We’re not there yet, but at least the mainstream is taking baby steps toward discovering and revealing just how kooky or not those “conspiracy theorists” are, who say FDR knew the attack on Pearl Harbor was coming and let it happen in order to justify entering America into WWII. The item below compares a newly declassified memo to the August 2001 memo that the Bush administration received, but some of us have known for a long time that the information FDR got was a lot more specific than the uncovered document and certainly more specific than the 2001 memo. At the same time, one keeps in mind an alternate and plausible theory, which holds that J. Edgar Hoover’s refusal to take seriously some very specific Pearl Harbor intelligence (provided by a Serb anti-German double agent) blocked it from reaching FDR. Still, John T. Flynn’s 1948 book The Roosevelt Myth is too damning about FDR specifically.

FDR warned of Pearl Harbor attack days in advance

By Eric Pfeiffer | The Sideshow – Thu, Dec 1, 2011

A new book reports that two days before the Japanese attack on Pearl Harbor that officially brought the United States into World War II, President Roosevelt was warned about such a possible attack in a memo from naval intelligence.

U.S. News’ Paul Bedard writes more about the story:

In the newly revealed 20-page memo from FDR’s declassified FBI file, the Office of Naval Intelligence on December 4 warned, “In anticipation of open conflict with this country, Japan is vigorously utilizing every available agency to secure military, naval and commercial information, paying particular attention to the West Coast, the Panama Canal and the Territory of Hawaii.”

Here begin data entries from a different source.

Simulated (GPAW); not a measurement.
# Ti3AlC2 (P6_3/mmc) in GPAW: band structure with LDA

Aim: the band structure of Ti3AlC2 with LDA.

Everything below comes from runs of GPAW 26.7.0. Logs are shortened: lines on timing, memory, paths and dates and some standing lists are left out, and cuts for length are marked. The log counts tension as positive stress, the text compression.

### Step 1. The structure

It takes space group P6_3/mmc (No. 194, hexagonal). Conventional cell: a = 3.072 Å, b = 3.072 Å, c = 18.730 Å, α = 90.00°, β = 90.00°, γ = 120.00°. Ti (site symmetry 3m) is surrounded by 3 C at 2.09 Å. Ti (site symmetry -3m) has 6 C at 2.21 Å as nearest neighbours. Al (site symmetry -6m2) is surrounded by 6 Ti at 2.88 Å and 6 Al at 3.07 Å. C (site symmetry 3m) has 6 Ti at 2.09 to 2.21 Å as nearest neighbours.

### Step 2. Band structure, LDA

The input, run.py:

The memo comes from Craig Shirley’s new book, December 1941: 31 Days that Changed America and Saved the World, which also reports that the Japanese were building a network of spies through their U.S. embassies and consulates. However, Shirley doesn’t blame FDR for failing to act on the memo; instead, he compares the Roosevelt administration’s inaction to the executive branch’s failure to act on pre-9/11 intelligence. In each instance, Shirley contends, the evidence suggests “that there were more pieces to the puzzle” that the White House missed in the days and weeks leading up to the attack. “So many mistakes through so many levels of Washington,” said Shirley. “Some things never change.”